Starting next year, publicly traded companies on the Nasdaq exchange will be required to annually disclose the demographic composition of their boards “using a standardized template” and have at least two board members that identify as female, LGBTQ, or a member of a racial minority group.
If they don’t have at least two diverse directors, they’ll have to explain why in their report.
“Our goal with this proposal is to provide a transparent framework for Nasdaq-listed companies to present their board composition and diversity philosophy effectively to all stakeholders,” Adena Friedman, president and CEO of Nasdaq, said in a release. “We believe this listing rule is one step in a broader journey to achieve inclusive representation across corporate America.”
Illinois and California have had state-level board diversity laws in place, but this represents the first standard with a scope affecting such a significant portion of the world’s largest companies.
“I think we have seen a lot of improvement in diverse representation at the board level for companies in these states because of these requirements,” Wes Bricker, a vice chair and U.S. trust solutions co-leader at PwC, told Fortune. “Boards that are not prioritizing diversity are doing themselves a disservice, regardless of what the laws and requirements are,” he later added.
The SEC approved the new rule Aug. 6, and the first board diversity reporting will be due via the companies’ annual report on Form 10-K or 20-F filings by August of next year. Friedman previously explained to Fortune how Nasdaq’s reporting requirements sit atop the SEC’s to provide a clearer picture of a company’s health and governance.
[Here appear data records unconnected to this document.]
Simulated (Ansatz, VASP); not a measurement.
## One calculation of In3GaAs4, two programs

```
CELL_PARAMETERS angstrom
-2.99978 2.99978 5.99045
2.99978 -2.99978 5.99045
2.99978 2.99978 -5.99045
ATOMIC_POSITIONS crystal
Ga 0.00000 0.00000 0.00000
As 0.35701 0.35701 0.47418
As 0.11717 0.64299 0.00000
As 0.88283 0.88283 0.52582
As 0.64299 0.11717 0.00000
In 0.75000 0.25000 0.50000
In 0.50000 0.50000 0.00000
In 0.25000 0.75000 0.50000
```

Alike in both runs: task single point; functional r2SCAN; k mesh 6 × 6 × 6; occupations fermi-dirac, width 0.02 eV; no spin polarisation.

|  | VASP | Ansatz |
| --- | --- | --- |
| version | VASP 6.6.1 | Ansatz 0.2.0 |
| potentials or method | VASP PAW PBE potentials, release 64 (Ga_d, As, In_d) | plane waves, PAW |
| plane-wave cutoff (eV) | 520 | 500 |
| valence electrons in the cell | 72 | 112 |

“The SEC requires enormous amounts of disclosure around business performance, business risks, operating risks, and financial performance,” she said. “Nasdaq then supplements that with more information we require regarding boards and governance. We examine the independence of board members, the composition of committees; governance has become our domain of expertise.”
The reasons for making this push are clear to Friedman, the SEC, and much of the business community: Investors are demanding greater diversity in leadership, and the long-term benefits of board and corporate diversity are becoming apparent as well.
“There’s a growing amount of evidence that diversity on boards is correlated with improved outcomes in two areas: risk controls—that’s important to us because investor protection is critical—and financial performance,” Friedman said.
Belen Gomez, vice president at Equilar, a company that Nasdaq is partnering with on this initiative, told Fortune that while board members historically have mostly been former CEOs and CFOs, companies looking to fill a board seat are now looking to former general counsels, chief human resource officers, and even technical leaders as well. She added that the GCs and CHROs, in particular, are attractive candidates for their ability to support environmental, social, and governance priorities.
“You don’t necessarily need a boardroom full of CEOs,” Gomez said. “Really thinking about different functional areas that add a lot of value and contribute a lot of great experiences and ideas around the table, the conversation has definitely shifted in terms of the other types of roles, and types of experiences that boards are expanding their scope and really looking at.”
Equilar’s database of over a million diverse board candidates is available to Nasdaq-listed companies and clients at no cost so that they can find people to help meet these new requirements. Gomez said this offering is meant to eliminate the common excuse from board selection committees that they don’t know of any qualified, diverse candidates or have any way of finding them.
Another common reason for the lack of diversity on boards, Bricker said, is poor succession planning at this level.
“Many companies wait for a director to retire before they even think about putting a succession plan in place,” he explained. “This last-minute reactive approach often impedes effective recruitment and hinders diversity progress.”
While it’s not always easy to add a new board member to meet the requirement, Bricker said it can be “a great solution,” even if it’s temporary, to increase the size of the board to allow for additions. “This is especially true if your board does not already have a robust individual director assessment process in place,” he added.
Bricker noted that many companies were already advancing their efforts in this space before it became a regulation, and those were the ones who have had the easiest time meeting this requirement or any other diversity requirements that will come through in the future.
“We have long known that diverse perspectives lead to open collaboration and more equitable, sustainable outcomes,” Bricker said. “Taking steps to diversify your board can deepen trust with your investors and stakeholders—falling short of what’s required may not sit well with them, and they are the ones who will be holding companies accountable.”